Earlier this spring, the City Council unanimously adopted rules to increase to up to $1,000 per violation or up to $10,000 a day for unlicensed commercial cannabis activity. Before that, the city could issue fines of $100, $200 or $500 for code violations, and there was no cap.

But on Tuesday, the council unanimously adopted a new ordinance, clarifying that each marijuana plant illegally cultivated outdoors or indoors in excess of the six plants that state law allows will be subject to separate administrative fines.

New rules also clarified that a property owner has the right to appeal a citation to an administrative hearing officer and possibly be given time to remedy the situation. To clear the fines, the property owner would have to prove that the tenant had the illegal cannabis, the rental agreement did not allow commercial cannabis and the property owner didn’t know the tenant was engaging in unlawful cannabis activity.
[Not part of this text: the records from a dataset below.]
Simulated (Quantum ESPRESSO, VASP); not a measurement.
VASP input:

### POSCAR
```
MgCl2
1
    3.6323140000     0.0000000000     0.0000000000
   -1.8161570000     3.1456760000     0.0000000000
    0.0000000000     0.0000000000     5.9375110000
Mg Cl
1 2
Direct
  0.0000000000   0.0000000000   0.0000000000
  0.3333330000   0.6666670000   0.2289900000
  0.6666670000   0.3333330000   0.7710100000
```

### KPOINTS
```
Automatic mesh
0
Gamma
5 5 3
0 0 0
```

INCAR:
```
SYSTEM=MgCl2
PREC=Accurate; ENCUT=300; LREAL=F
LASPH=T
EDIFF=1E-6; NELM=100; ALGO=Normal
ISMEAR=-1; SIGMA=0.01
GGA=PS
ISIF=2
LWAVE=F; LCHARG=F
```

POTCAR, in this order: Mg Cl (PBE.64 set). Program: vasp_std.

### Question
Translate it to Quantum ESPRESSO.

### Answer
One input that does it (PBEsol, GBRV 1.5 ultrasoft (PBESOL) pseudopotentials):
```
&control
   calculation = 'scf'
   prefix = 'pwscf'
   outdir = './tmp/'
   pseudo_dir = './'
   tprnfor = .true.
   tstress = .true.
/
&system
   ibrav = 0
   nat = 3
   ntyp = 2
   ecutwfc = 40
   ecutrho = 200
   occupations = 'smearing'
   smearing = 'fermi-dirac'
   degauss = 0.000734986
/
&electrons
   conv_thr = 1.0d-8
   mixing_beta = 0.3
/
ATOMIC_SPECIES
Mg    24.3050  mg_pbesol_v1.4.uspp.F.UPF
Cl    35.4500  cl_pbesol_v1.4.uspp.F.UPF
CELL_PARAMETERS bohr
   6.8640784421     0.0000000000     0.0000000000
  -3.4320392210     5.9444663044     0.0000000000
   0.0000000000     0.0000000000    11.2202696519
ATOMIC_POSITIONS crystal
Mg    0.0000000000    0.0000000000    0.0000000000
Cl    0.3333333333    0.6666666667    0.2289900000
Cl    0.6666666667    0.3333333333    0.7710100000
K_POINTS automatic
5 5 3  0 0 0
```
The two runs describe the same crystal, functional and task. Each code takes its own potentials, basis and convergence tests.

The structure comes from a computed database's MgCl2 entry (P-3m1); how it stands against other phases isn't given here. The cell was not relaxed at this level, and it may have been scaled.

Failure to prove all three conditions would result in the fines being upheld, according to the staff report.

Councilman George Fuller, though, said it was the property owner’s responsibility to keep an eye out for such illegal doings.

“I don’t give landowners much slack and not knowing that cannabis is being grown inside their grow house,” he said. “I think it’s their responsibility to look at it. There’s many indicators – increased electrical use, increased water use. Nobody’s coming into the house. It’s got papered over.”

According to staff, property owners will be mailed a notification when code enforcement issues a violation to a property, which may include a citation. If the notice is returned, additional steps are taken to find the owner, and once located, a hearing is set and the administrative judge determines the amount of time the owner has to correct the issue.

Councilman Aaron Meadows, who works in real estate, said property managers can’t simply go into people’s houses to see if there are illegal grows or anything else.

“We don’t have that right,” he said.

Property owners and tenants have obligations to each other under California law that are “well-stated and regulated” and the city does not get involved in those rules, City Attorney Derek Cole noted.

“Our hearing officer is going to expect the landlord to come forward with some facts (to avoid a citation),” he said. “But, I think all of the concerns you’re raising – all of you – make some very good points. I do think the drafting of the ordinance captures that and gives us flexibility.”

Assembly Bill 1684, which became effective Jan.1, allows municipalities to impose higher fines on both the property and each of its owners, declaring the unauthorized business a public nuisance.

Under the new state rules, fines can be levied for all unlicensed commercial cannabis activity, including the cultivation, manufacturing, processing, distribution, or retail sale of cannabis products.